Ron, I'm very confused... You wrote
:
:The big thing to remember is that this altitude/velocity combination is
:*inviolate*. Increase your velocity, and you climb into an elliptical
rbit with a higher average altitude or even shoot away, free of the
:Earth's gravity. Decrease the velocity, and you drop into an elliptical
rbit with a lower average altitude...too much lower, of course, and you
:impact the Earth.
OK, I think I understand. If you're in LEO and you want to go to a
higher orbit, you have to add not just altitude, but velocity. So you
point your self forward and up, light the rocket and climb and
accelerate.
:
:Left to their own devices, the Main Station would require an orbital
:velocity of about 10,000 FPS, and the Way Station about 25,000 FPS. The
:Main station would float in stately grace, fixed above a spot on the
:equator. In truth, though, it doesn't care about what's below it...all it
:knows is that it orbits the Earth once every day. The fact that the Earth
:turns to keep the same point underneath it is trivial. At the same time,
:the Way Station whizzes past underneath, 13 orbits per day.
And that's where I'm confused. Isn't 10,000 fps at GEO a lot less
than the 25,000 FPS at LEO?
I understand that the actual distance, the circumference, of the orbit
at GEO is a lot bigger than at LEO, and I'd always thought that
accounted for lower satellites going "faster" around the earth in
radians or orbits per day.
It's the spinning ice skater/angular velocity thing that has me
confused. Pull in the arms, you spin faster, but drag slows you down.
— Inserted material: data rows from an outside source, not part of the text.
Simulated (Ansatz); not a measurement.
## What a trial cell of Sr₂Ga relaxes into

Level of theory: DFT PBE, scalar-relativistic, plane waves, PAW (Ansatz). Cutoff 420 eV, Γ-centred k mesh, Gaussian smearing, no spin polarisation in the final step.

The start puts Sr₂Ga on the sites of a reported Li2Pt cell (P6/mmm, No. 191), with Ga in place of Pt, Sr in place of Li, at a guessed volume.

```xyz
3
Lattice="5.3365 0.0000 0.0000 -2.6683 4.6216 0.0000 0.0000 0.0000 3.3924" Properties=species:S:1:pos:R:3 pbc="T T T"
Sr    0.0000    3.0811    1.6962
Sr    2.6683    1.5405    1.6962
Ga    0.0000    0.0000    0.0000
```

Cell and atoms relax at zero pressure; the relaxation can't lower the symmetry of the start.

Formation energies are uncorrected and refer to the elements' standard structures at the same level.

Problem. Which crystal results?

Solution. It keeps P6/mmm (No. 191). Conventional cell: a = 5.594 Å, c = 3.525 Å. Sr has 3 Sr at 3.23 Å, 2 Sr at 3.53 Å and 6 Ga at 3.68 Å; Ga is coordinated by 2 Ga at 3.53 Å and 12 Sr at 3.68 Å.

Put out your arms, you go slower - your hands are going the same speed
in FPS as before, but they're going around a bigger circle.
Why is it that in going from LEO to GEO you're getting rid of speed?
Maybe this will do it. Say I'm in a nice, stable, circular orbit at
GEO. I want to drop to a nice, stable, circular orbit 100 miles
lower. I don't care about the orbital period, I just want to do it.
Which way do I point my nose before I light my rocket?